I’ve been there - studying model output for hours to check a model is working. There’s some better ways than this. For example designing backtests to check a model does better than a baseline. The trouble with these methods is they don’t categorically show that a model doing exactly as it is designed to do; they’re also not automated, or (as with a backtest) are expensive to run; and sometimes they’re harder to design than the model itself! Tests that are not automated mean as soon as you make changes you need to do another lengthy check or risk the model being invalid. Other options are unit and integration tests, which are automated, but these don’t explicitly check the model is working correctly.
The way I solve this problem is test datasets. We often spend a lot of time as data scientists waiting for data to arrive. Why not create a test dataset during that time (it only takes about an hour for simple pipelines, which is a lot less than typical data lead time). This test dataset should: be modelled off the schema of your source data; have output that, once processed through your modelling pipeline, is known exactly. For example:
- If you have a regression pipeline, you could generate random linearly related data and check held-out predictions match your actuals within a desired level of tolerance.
- If you have a forecasting pipeline, you could check it can predict on timeseries data generated from an ARIMA process within a desired level of tolerance.

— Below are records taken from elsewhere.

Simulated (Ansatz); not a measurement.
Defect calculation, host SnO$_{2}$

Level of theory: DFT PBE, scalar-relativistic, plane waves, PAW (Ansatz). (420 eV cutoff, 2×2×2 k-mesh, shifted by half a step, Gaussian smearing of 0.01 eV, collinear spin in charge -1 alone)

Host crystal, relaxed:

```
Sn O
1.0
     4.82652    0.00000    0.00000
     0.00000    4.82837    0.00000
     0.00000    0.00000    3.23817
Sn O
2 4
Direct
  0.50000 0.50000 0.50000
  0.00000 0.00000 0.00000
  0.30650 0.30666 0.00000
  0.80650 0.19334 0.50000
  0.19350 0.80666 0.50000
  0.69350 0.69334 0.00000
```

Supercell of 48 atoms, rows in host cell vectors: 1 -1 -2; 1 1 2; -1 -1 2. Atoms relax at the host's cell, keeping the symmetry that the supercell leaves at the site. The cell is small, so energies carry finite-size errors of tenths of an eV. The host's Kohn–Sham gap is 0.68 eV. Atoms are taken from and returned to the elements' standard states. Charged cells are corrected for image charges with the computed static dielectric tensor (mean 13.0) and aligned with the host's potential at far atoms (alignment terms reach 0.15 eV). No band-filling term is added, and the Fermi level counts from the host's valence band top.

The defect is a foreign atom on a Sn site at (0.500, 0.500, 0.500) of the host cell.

This does not replace the function of a backtest: it is not checking if the model actually works well on the problem at hand. But what it does is check that your modelling pipeline is doing exactly what it’s designed to do. This is especially important when you have quite a complex pipeline which is doing multiple data transformations before applying the model. It’s easy to make a mistake with these transformations and not notice. The test can also be automated, and is cheap to run (if you keep your test dataset small), so you get a free integration test on your full pipeline. That way if you make any changes you can just run the test again to check things are still working as expected. You can also add some tests in between different stages of the pipeline to get integration tests on different parts of the pipeline for free.